Hello everyone welcome to blender Basics. Today I’ll be teaching you about the materials in blender.
What is the Shader Editor in Blender
Click on the cube and go to the top where there are a bunch of different options. Click on shading and this will bring you to the material viewport.
Basics of Materials in Blender
First up is the base color. Click on the white rectangle and you’ll be given a color wheel. You could change the hue, the saturation, and the values.
Next up is metallic. A value of one will give you a metal a value of zero will give you a non-metal.
Next up is roughness. A value 1 will give you something that is non-reflective a value of 0 will give you something very reflective.
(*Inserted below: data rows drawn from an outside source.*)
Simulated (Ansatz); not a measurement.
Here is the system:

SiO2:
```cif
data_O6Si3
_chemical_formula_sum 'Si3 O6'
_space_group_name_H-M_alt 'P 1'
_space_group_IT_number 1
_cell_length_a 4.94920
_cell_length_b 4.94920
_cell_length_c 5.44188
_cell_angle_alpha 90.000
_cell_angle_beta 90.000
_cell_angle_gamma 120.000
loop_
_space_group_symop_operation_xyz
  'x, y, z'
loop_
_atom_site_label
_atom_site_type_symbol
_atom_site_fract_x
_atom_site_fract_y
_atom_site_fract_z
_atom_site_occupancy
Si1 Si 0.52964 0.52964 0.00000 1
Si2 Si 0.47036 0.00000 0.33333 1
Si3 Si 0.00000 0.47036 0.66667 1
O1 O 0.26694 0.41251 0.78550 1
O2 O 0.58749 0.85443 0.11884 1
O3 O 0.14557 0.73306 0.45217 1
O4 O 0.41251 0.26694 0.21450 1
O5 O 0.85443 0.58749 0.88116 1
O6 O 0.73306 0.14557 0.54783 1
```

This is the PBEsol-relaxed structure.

Next up is emission. Click on the black rectangle and increase the brightness(value). You can change the hue and the saturation. We can then change the emission strength. This will increase the brightness and lowering it will decrease the brightness.
How to Combine Materials
What you can now do is add multiple materials to an object. Go to the right panel and click on the red circle with checkers on it. Click the plus sign and make a new material. Make this into whatever you want. You can make a third material and make this into whatever you want.
You can now assign these materials to whichever face you want. Press “tab” and go to face selection. Click the face you want and press assign. Do the same with the third material, and now you have an object with three different materials on it.
Some Important Textures
There are three textures that are key to making procedural materials(materials with unlimited variations). They are the noise texture, the musgrave texture, and the voronoi texture
You can click “shift a” to open up a menu. You can then go down to texture and click on the musgrave texture, noise texture, and finally the voronoi texture.
Before we continue we need to search an 1add-on. Go to the top left corner and click edit. Then you will click on preferences and make sure you have the node Wrangler enabled.
From here you can now click on the musgrave texture and press “shift ctrl” and left click. Now you’ll be able to view the texture in the viewport. You can do the same with the noise texture and the voronoi texture.
Noise Texture
We will start with the noise texture. First click on the texture and press “ctrl t”. This will give you a texture coordinate and a mapping node. Change it to object and you’ll be able to change the position, the rotation, and scale. However you can control the entire scale on the scale input.
Next up is the detail this will allow you to change the resolution of the texture.
We can skip the roughness for now and we can go straight to distortion. This will allow you to change the distortion of the texture.
Musgrave Texture
For the musgrave texture you can again press “ctrl t” to give it the texture coordinate and the mapping node. Change it to object and you can change the scale, the details, and the dimension
Dimension will allow you to change the complexity of the shape. A higher value will make stuff simpler and a lower value will make things more complex. You can clearly see the difference between a value of 0 and a value of 4.
We can ignore the bottom one.
There are also five different types of musgrave textures. FBM(Fractal Brownian Motion), which is the one that we have right now, Multifractal, Hybrid Multifractal, Ridged Multifractal, and Hetero Terrain(Heterogeneous Terrain).
Voronoi Texture
Finally we have the voronoi texture. You can press “ctrl t” and set it to object. Then you can change the scale or the randomness.
The randomness controls the, well, randomness of the texture. A value of 0 make it like a perfectly square and a value of 1 will make it organic.
There are five features for the voronoi texture. There is the F1, the F2, the Smooth F1, the Distance to Edge(used to make cracks), and the n-Sphere Radius.